Thursday, 2 December 2010

The more you learn, the less you know . .

Having recently completed a 2nd-year higher–ed module in astronomy and cosmology, awaiting my score with eagerness but little confidence, I have a much better understanding of the big things in the universe (from stars upwards) – how they are born, live and die, interact with each other, and are used to learn more about the big picture. I have also covered special and general relativity, scaling, the event history of the big bang and various models of the expansion and the likely outcome of the universe. But I can’t say I have yet understood much of that part. The algebra at this level is linear and straightforward – (1/Hubble constant) gives the age of the universe. The next level requires much more maths, so to me it means that the study is moving away from an intuitive understanding, and more an interpretation of the algebra.

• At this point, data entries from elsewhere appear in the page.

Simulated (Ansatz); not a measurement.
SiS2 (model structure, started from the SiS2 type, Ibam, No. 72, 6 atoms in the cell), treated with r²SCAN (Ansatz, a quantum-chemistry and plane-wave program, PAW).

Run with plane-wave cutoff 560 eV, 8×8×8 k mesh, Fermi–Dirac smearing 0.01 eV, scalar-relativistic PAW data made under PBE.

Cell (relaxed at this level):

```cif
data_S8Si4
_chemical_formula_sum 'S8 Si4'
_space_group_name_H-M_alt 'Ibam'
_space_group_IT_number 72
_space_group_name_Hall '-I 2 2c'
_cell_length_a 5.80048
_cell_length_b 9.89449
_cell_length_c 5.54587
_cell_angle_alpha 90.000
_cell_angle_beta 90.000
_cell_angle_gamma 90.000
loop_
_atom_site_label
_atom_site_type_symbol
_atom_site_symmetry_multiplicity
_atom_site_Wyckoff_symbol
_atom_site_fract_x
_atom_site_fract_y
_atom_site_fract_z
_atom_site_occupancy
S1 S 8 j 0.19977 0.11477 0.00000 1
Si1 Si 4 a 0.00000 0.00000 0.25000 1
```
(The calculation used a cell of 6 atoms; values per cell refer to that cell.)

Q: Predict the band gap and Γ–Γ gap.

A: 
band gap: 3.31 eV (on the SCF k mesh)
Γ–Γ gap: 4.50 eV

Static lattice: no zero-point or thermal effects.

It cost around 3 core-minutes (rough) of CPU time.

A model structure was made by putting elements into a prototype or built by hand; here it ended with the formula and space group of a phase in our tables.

It is as if some cosmologists live in the real world (the ones who don’t “do” dimensions) and others manipulate maths in an attempt to explain the so-far inexplicable.
The most interesting outcome of the module for me was the summary of ongoing mysteries. The nature of dark energy and dark matter; why, after the big bang and the annihilation of matter with antimatter, was some matter left over; the process of inflation in which the universe expanded many orders of magnitude in a minute space of time, in order to explain the horizon problem; and the failure to reconcile gravity with the other fundamental forces (there were more, I am writing this from memory). Another is the ‘pressure waves’ which cause galactic spiral arms to ‘orbit’ the centre in an unexplained way.
I have also read Prof Hawking’s book The Grand Design, very illuminating and from which I took two key points. The first is the credibility he gives to the possibility of 10^500 universes being created each with different laws, those that survive any length of time being the ones whose laws of physics are mutually sustainable. The figure of 10^500 is as near infinity without saying infinity. One feature of a good theory is elegance, but this is as elegant as a blunderbus (in my respectful opinion). Come back God, all is forgiven! (That will be a prayer, then . .)
The second is his sudden diversion to explain that there are only four big dimensions, three in space and one in time (3s+t) – there cannot be a fifth (4s+t), otherwise gravity would exert a smaller pull than it does (instead of the inverse square law, the inverse cube law would apply). This is where I feel that, in my present naivety, I can make a challenge. I think:
- General relatively says that there is a fifth large dimension (total 4s+t) in the observation of the curvature of space-time. Just like the bobbles on the surface of an orange may suggest to an ant walking on it that there may be an up-down dimension to add to forward back and left-right. And its infinite surface is not so infinite after all
- Dimensions can depend on scale. Not just their perception/measurement, but their existence, depends on size
- The discovery of dark matter on the galactic scale (some 90% of the mass of a large galaxy like our own as measured by its gravitational effects on its own stars and neighbouring galaxies is dark, ie unexplained, matter) suggests that, instead, there is a phenomenon that known matter on the galactic scale exerts less force than the 3s+t model allows
- The discovery of dark or “missing” energy looks to me like the kind of balanced rotation (in the 4s+t toroid concept) that is continuously accelerating all masses in the ‘medium’ of space, and giving the observed mutual attraction of gravity.
So I think I have made some progress in 2010, but have yet to find out how much.